Comment by JSeiko

15 hours ago

Hi! I'm one of the programmers at Gutenberg. We've been improving the site a lot over the past few months (and more is coming!). If you haven't visited the page recently, it's worth checking out again: https://www.gutenberg.org/

60 comments

JSeiko

svat 11 hours ago

Have you considered having a detailed version history for each book (etext)? The process of submitting fixes to typos etc in books involves sending an email (https://www.gutenberg.org/help/errata.html) and although the last time I did this (2011) the fixes did get applied reasonably quickly (couple of days), it all felt a bit opaque. The version history could also include the project (usually PGDP correct?) the etext originated from; that way one would be able to compare against the actual page scans.
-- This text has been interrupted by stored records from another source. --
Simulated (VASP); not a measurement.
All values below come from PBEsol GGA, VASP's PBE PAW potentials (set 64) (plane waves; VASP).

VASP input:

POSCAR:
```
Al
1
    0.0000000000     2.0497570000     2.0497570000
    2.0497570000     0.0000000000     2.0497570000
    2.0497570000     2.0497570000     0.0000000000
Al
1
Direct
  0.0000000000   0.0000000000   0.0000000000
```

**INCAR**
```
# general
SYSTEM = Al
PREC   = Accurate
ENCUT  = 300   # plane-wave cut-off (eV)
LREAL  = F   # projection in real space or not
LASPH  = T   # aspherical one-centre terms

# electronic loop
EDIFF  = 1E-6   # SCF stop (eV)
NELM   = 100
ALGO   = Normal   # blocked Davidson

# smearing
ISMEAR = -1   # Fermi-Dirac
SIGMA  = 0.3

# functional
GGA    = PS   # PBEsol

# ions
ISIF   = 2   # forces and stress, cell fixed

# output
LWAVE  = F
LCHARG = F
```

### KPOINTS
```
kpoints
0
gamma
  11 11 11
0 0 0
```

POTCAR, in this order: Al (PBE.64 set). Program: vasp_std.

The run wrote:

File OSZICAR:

I have very mixed feelings about Standard Ebooks and would much prefer being able to use Project Gutenberg directly, but one good thing Standard Ebooks does is that every book has an associated git repository (on GitHub), so it's (in principle) possible to see a history of fixes to the text over time.

gluejar 10 hours ago

We're using git repos internally to keep history for each book. They existed on github for a while, but our implementation was awkward, and too big of project for the volunteer dev team. But it's likely that we'll evolve towards that.
marcprux 7 hours ago

> I have very mixed feelings about Standard Ebooks[…]
Why?
JSeiko 10 hours ago

I believe our new-ish CEO Eric Hellman actually did some work on something very similar
JSeiko 11 hours ago

That's an interesting idea. not a small feat to accomplish though ...

jefurii 13 hours ago

When I thought about Project Gutenberg I remembered that original brutalist non-design. The current site has been very tastefully updated but looks like it's still very accessible if you turn styles off. Great job!

JSeiko 13 hours ago
sadly HN doesn't have a "heart" emoji I could use :D
- ricardonunez 7 hours ago
  
  I like the design but liked the previous design as well, it was unique and Craigslistish, you knew what website you were visiting just by looking at it.
- Wistar 13 hours ago
  
  ♡
- ok_dad 10 hours ago
  
  <3
  Less than three is a classic!

lucb1e 11 hours ago

Huh that's interesting: 4.5 seconds for the TCP handshake and an additional 9.2 seconds for the TLS handshake. Is this some kind of captcha, since most bots would disconnect before that, so if you complete it once then it knows you're good? (Until the bots catch on of course, but so long as it works it's relatively unintrusive and not discriminatory against uncommon client software (that is, non-Chrome/ium).) The rest of the requests were lightning fast

Edit: welcome to your first comment after 9 years on HN btw, nice to have you here!

codys 11 hours ago

I think their site is just slow, potentially because more people than they are used to are trying to view it.
I was unable to load it initially (got an error from firefox) and had to re-attempt. Still slow if one forces a reload (shift-r, etc, to not use local cache).
JSeiko 11 hours ago
we are having occasional lows in page speed performance due to LARGE amounts of bot traffic. full disclosure - we've not really been able to resolve this fully/well. Let us know if you have a good idea for how to deal with it
- dimava 7 hours ago
  
  If it's purely bot traffic, then Anubis could help
  You could have seen it on some websites already
  https://anubis.techaro.lol/
  
  1 reply →
- gropo 10 hours ago
  
  Do you host a torrent?
  I have about 50k of the books, I would have used a torrent of just the txt files if it was prominent.
- lucb1e 11 hours ago
  
  I'm only a small-scale sysadmin but the way that I understand the internet is that you send abuse notifications to the IP address block owner and, if it doesn't get resolved, you block. The whois/rdap database reveals which IPs all belong to the same hosting provider or ISP, so you can summarize that all to one list of IP addrs + timestamps per some time period
  The ISP actually knows which subscriber is on that line, can send them notices, block them, terminate them... loads of things that you simply cannot do because you have no relation to this person. And frankly I wouldn't want to need to have a personal relation with every website that I visit; my ISP can reach me if there is anything relevant to continued use of the internet. From personal experience, when I was a teenager, the ISP cutting our household off after an abuse report was an effective way of stopping what I was doing
  
  3 replies →
- TurdF3rguson 11 hours ago
  
  CF cache?

0x0203 9 hours ago

As long as you're taking suggestions, since many of the books are quite old, adding a publication date or date range to the search functionality might be nice. I personally would find it very useful since I have a tendency to look for things that are older than year _x_ when researching various things.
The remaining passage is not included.